A review of floating point scalar/vector processing on modern CPUs
The idea of vector processing dates back to old time vector processors, but these processors had been superseded by modern architectures with cache systems. So we focus on modern CPUs, especially x86 and x86-64. These architectures are the main stream in high performance scientific computing.
Since i386, Intel introduced the floating point stack where floating point numbers up to 80-bit wide can be held. This stack is commonly known as x87 or 387 floating point "registers", with a set of x87 FPU instructions. x87 stack are not real, directly addressable registers like general purpose registers, as they are on a stack. Access to register st(i) is by offsetting the stack top register %st(0) or simply %st. With help of an instruction FXCH which swaps the contents between current stack top %st and some offset register %st(i), random access can be achieved. But FXCH can impose some performance penalty, though minimized. x87 stack provides high precision computation by calculating intermediate results with 80 bits of precision by default, to minimise roundoff error in numerically unstable algorithms. However, x87 instructions are completely scalar.

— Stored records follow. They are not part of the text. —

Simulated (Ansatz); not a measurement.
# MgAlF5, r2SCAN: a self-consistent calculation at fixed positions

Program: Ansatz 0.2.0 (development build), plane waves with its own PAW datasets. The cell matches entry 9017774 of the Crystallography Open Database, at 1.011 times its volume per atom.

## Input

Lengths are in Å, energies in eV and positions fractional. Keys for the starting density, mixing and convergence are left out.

The first effort on vectorization is the MMX instruction set, which implemented integer vector operations. The vector registers under MMX are 64-bit wide registers MMX0, MMX1, ..., MMX7. Each can be used to hold either 64-bit integers, or multiple smaller integers in a "packed" format. A single instruction can then be applied to two 32-bit integers, four 16-bit integers, or eight 8-bit integers at once. So now there are the legacy general purpose registers for scalar integer operations, as well as new MMX for integer vector operations with no shared execution resources. But MMX shared execution resources with scalar x87 FPU operation: each MMX register corresponded to the lower 64 bits of an x87 register, and the upper 16 bits of the x87 registers is unused. These MMX registers were each directly addressable. But the aliasing made it difficult to work with floating point and integer vector operations in the same application. To maximize performance, programmers often used the processor exclusively in one mode or the other, deferring the relatively slow switch between them as long as possible.
Later, SSE created a separate set of 128-bit wide registers XMM0–XMM7 along side of x87 stack. SSE instructions focused exclusively on single-precision floating-point operations (32-bit); integer vector operations were still performed using the MMX register and MMX instruction set. But now both operations can proceed at the same time, as they share no execution resources. It is important to know that SSE not only do floating point vector operations, but also floating point scalar operations. Essentially it provides a new place where floating operations take place, and the x87 stack is no longer prior choice to carry out floating operations. Using XMM registers for scalar floating point operations is faster than using x87 stack, as all XMM registers are easier to access, while the x87 stack can't be randomly accessed without FXCH. When I posted my question, I was clearly unaware of this fact. The other concept I was not clear about is that general purpose registers are integer/address registers. Even if they are 64-bit on x86-64, they can not hold 64-bit floating point. The main reason is that the execution unit associated with general purpose registers is ALU (arithmetic & logical unit), which is not for floating point computation.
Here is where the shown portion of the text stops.